In addition, defendants posit that plaintiffs' son, Richard Golio, Esq., represented the seller, Marie Fava in the short sale of 101 Country Ridge Road to his parents, plaintiffs at bar. Defendants further posit that Richard Golio contacted Edward Blumenfeld who had been associated with the development corporation for the Bloomingdale Estates Subdivision, Westchester Heights Development Corp. Golio purportedly requested that Blumenfeld sign a quitclaim deed for the strip of land at issue. Ultimately, Blumenfeld did sign a quitclaim deed, but he did so without indicating his authority or title to sign on behalf of Westchester Heights Development Corp. The Westchester County Clerk apparently rejected the filing of the quitclaim deed because the TP 584 Title contained the title “officer” next to Blumenfeld's signature and the TP 584 Title and the deed need to match titles. Golio then added Blumenfeld's title, “Officer,” intitalling the change and resubmitted the quitclaim deed. The County Clerk accepted the deed for recording. Defendants maintain that the quitclaim deed covers only a portion of the property in dispute, i.e, 10 feet of the 12.5 foot width.
On September 1, 2016, plaintiffs obtained a mortgage from counterclaim defendants, Mortgage Electronic Registration Systems, Inc. (“MERS”) as mortgagee in a nominee capacity for Caliber Home Loans, Inc. (“Caliber”) which was secured by a portion of Section 8, Block 3407, Lot 10. By quitclaim deed dated December 28, 2016, a different portion of Section 8, Block 3407, Lot 10 was transferred to plaintiffs from Westchester Heights Development Corp. A little over one year later, on or about October 23, 2017, plaintiffs executed a gap mortgage and Consolidation, Extension and Modification Agreement (“CEMA”) in favor of MERS and Caliber which covered the properties described in the September 2016 mortgage and that described in the quitclaim deed of December 2016. The initial mortgage was for $ 400,000. After the quitclaim deed was filed, plaintiffs apparently received an additional $ 256,000 as the CEMA was for a total of $ 636,000. Defendants contend that Caliber had to have appraisals and other materials to learn the loan to value ratio, which should indicate how much value is assigned to improvements and the alleged addition of the property described in the quitclaim deed.

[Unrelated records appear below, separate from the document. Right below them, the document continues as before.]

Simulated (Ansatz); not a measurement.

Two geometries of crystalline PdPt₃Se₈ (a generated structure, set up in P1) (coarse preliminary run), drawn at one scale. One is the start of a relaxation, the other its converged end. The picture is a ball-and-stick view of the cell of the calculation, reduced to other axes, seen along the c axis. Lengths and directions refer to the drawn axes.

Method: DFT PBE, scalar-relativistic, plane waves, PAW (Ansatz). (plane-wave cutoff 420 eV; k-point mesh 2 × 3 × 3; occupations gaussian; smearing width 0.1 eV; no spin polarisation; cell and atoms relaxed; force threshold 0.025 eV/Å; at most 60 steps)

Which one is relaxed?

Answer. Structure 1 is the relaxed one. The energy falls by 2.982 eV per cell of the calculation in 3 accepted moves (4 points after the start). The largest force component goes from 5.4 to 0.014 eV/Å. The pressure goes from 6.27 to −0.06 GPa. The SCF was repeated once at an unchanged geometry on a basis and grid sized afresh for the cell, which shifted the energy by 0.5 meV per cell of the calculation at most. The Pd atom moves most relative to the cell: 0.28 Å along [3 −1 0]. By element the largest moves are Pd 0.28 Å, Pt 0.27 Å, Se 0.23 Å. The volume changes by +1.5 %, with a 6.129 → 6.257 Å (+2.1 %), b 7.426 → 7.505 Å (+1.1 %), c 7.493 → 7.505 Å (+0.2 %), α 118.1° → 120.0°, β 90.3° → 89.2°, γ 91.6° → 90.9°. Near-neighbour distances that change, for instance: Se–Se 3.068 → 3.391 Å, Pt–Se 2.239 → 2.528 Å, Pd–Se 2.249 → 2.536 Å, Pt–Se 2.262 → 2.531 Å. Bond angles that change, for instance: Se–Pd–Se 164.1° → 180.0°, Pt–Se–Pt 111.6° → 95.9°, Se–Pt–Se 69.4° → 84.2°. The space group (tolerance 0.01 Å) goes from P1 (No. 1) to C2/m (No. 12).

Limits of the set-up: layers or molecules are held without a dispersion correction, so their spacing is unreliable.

Defendants also note that counterclaim defendants allege in their verified reply to counterclaims with crossclaim and counterclaim that if defendants are successful, counterclaim defendants' consolidated mortgage will not encumber the parcel of land that is the subject of the quitclaim deed and that they will not be able to turn to that parcel for security in the event of a default, thereby inequitably benefitting and unjustly enriching plaintiffs.
As part of discovery in this case, defendants demanded that counterclaim defendants MERS and Caliber produce the loan applications by plaintiffs to the counterclaim defendants and the Affidavits of Title and Affidavits of Use and Occupancy in the possession of the counterclaim defendants as well as the settlement agreement, related correspondence and attachments between the plaintiffs and the counterclaim defendants. Counterclaim defendants objected. When the parties were unable to resolve the dispute following a number of good faith attempts and compliance conferences, the court issued a briefing schedule for the instant motion.
With respect to the loan applications, defendants argue that the loan applications include a legal description of the property to be mortgaged and that any similarities, differences and /or alterations of those descriptions is material and relevant to defendants' quiet title action and claims of the plaintiffs as well as MERS and Caliber. The representations plaintiffs made on their loan applications to MERS and Caliber in connection with their 2016 and 2017 mortgages are material and relevant as to what property plaintiffs believed they were purchasing and securing mortgages at those times. If plaintiffs represented to MERS and Caliber that they did not own the realty described in the quitclaim deed until after that deed was recorded, then the falsity of their claim that they obtained all of Lot 10 from Marie Fava in 2016 would be exposed. The description of the property listed in the loan applications is also relevant to whether MERS and Caliber should have known of the defendants' alleged possession of the property at issue. Defendants also argue that the accuracy of plaintiffs' representations in the loan applications bear on the likelihood of a systematic deceitfulness on plaintiffs' part which is relevant to defendants' affirmative defenses of unclean hands and may support the assertion that plaintiffs secured the quitclaim deed by false pretenses.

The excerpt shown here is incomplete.